Church of the Pater Noster and the Lord’s Prayer
Set on the top of Mount of Olives, east of Jerusalem’s Old City, the Church of the Pater Noster is a significant historical landmark. By Centuries-old Christian tradition it marks the spot where Jesus taught his Disciple a chant known as “The Lord’s prayer”.
Mount of Olives is a ridge overlooking Jerusalem’s old city that is associated with several pivotal events in Christian history. Jesus Entered Jerusalem from the Mount of Olives (Luke 21), he was captured at its foothill (Luke 22), and from its summit he ascended to the heavens after his resurrection (Acts 1). Empress Helena established the church of the Pater Noster in the 4th century, initially naming it “Eleona” (Greek for “Olives”) as it nestled within an olive grove. It was first associated with the ascension of Jesus, but later pilgrims pointed to a higher point on the mountain as the more likely spot of Jesus’ ascension.

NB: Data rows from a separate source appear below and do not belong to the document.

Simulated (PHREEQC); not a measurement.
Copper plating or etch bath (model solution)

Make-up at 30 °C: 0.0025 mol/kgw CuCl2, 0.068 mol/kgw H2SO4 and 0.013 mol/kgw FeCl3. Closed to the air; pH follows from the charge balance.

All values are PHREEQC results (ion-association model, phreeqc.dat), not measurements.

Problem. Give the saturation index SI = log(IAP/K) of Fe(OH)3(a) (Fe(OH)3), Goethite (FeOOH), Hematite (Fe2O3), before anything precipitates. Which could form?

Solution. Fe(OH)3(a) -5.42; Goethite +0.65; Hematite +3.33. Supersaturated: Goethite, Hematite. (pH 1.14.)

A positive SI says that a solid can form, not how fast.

The Church Destroyed, and Restored
In 614 AD the Persians invaded Jerusalem and plundered it. Over 26,000 of its Christian residence were massacred, and the Eleona church was destroyed. In the 13th century the Crusaders restored the church, but they associated it with the “Lord’s Prayer”:
“Our Father in heaven, hallowed be your name. Your kingdom come, your will be done, on earth as it is in heaven. Give us this day our daily bread, and forgive us our debts, as we also have forgiven our debtors. And lead us not into temptation, but deliver us from evil.” (Luke 11:2-4)
In 1857 a French noblewoman purchased the compound. The church was excavated, partially restored, and opened for visits.
Visiting the Church
The Church of the Pater Noster welcomes visitors Monday to Saturday from 8:00 to noon, and from 14:00 to 17:00. Enter the main courtyard where plaques presenting the Lord’s Prayer in over 140 languages are on display. Continue to the central cave, said to be where Jesus introduced the Lord’s prayer and the Small Apocalypse (Luke 21). This sacred space offers a unique opportunity to immerse yourself in the historical and spiritual significance of Jesus’ teachings.